June 5, 2026

Protecting suburb views costs renters 35% more according to Treasury’s own data

Explore the modern skyline of Auckland with its iconic waterfront view featuring skyscrapers and a tranquil harbor.

Three cuts, no committee

Housing Minister Chris Bishop has now reduced Auckland’s minimum housing capacity target twice since February 2026, bringing it from approximately 2.07 million homes under Plan Change 78 down to 1.4 million under Plan Change 120. That is a 23% reduction from the original figure. The Resource Management (Auckland Housing) Amendment Bill was passed under urgency without select committee referral, meaning the development industry had no formal opportunity to push back.

The existing Auckland Unitary Plan already allows for approximately 1.2 million homes, including 900,000 in residential areas. That means up to three-quarters of the additional capacity the new plan was supposed to unlock may now be gone.

Bishop’s line is that “nothing has fundamentally changed”, with officials estimating real-world capacity will still land around 1.6 million once mandatory upzoning around City Rail Link stations is factored in. He called the original 2 million target “a red herring that transformed into a lightning rod”. Auckland Mayor Wayne Brown was blunter: “Bishop’s been done over by his own party and Act.”

The political pressure came from property-owning suburbs

The push to scale back came primarily from ACT leader David Seymour, Prime Minister Christopher Luxon, and Howick MP Simeon Brown, all of whom opposed intensification in wealthier suburbs like Botany, Parnell, and Epsom. Seymour framed the retreat as a return to the status quo, saying the 1.4 million figure “brings the number closer to the Auckland Unitary Plan agreed on way back in 2016.”

Greater Auckland’s Connor Sharp called it “galling to see senior politicians (and coincidentally property-owners) like Christopher Luxon, Simeon Brown and David Seymour vehemently opposing the plan” and warned the headline cuts reward NIMBY groups to keep scaremongering.

Dr Eric Crampton, Chief Economist at the New Zealand Initiative, identified the political trap precisely in February 2026: “If central government sets housing targets reflecting only the number that are likely to be built, the number would draw far less opposition. But housing would remain expensive.” A smaller number is politically easier. It is also economically worse.

The 2016 reform worked and this risks unwinding it

The evidence is not ambiguous. A November 2024 Treasury Housing Technical Working Group analysis found that six years after the 2016 Auckland Unitary Plan upzoned roughly three-quarters of the city’s residential land, rents for three-bedroom dwellings were 22-35% lower than they would have been without reform. New dwelling permits per capita doubled within five years. Meanwhile, the urban fringe land premium hit $378.40 per square metre in 2021, up from $176 in 2010, direct evidence that supply restrictions still capitalise into land prices.

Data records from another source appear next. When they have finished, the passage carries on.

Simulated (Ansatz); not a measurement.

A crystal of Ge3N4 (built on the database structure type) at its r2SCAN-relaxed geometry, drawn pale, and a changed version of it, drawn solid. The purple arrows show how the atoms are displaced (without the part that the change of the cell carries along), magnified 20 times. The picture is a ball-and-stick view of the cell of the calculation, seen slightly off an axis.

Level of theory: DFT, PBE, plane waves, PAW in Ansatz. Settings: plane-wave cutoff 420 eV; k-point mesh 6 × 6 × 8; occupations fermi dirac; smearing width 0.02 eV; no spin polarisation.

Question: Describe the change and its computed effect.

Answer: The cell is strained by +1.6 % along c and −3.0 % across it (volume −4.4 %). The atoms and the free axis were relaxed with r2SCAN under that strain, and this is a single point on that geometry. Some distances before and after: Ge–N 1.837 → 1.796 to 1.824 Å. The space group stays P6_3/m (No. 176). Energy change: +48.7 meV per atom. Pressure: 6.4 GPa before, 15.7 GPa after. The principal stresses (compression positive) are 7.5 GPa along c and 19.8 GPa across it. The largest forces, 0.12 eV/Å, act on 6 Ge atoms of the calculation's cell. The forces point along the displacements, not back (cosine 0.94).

The development sector is already on its knees. Mark Todd, co-founder of apartment developer Ockham, told The Spinoff his firm has laid off 10 of its 27 staff. Just 16 apartments were sold off-plan across the entire city in Q4 2025, compared to around 700 per quarter at the mid-2010s peak. Todd’s verdict: “All the success in Auckland housing is despite the meddling from Wellington.”

This is a labour market problem disguised as a planning debate

Auckland’s unemployment rate hit 6.4% in December 2025, the highest since 2014, with employment growth negative for six consecutive quarters. The median house price sits at $1,040,000. Consenting data shows 15,985 dwellings consented in the year to March 2026, up 14% annually but still 27% below the September 2022 peak. Only 23% of new dwellings were within 1,500 metres of the rapid transit network.

For business owners trying to hire in Auckland, this is the sharpest edge of the problem. A city where workers cannot afford to live near jobs is a city with longer commutes, higher wage demands, and reduced capacity to attract talent. Restricting where housing can be built does not just protect leafy suburbs. It raises the cost of doing business for every employer in the region.

The HUD Cabinet paper also exempts Auckland Council from preparing its Housing and Business Development Capacity Assessment for the 2027 Long Term Plan, removing a key accountability mechanism at a critical planning juncture. The government has simultaneously reduced the target, bypassed scrutiny, and eliminated the reporting requirement that would have measured the consequences. If you were designing a policy to protect incumbent homeowners while ensuring nobody could track the damage, this is exactly what it would look like.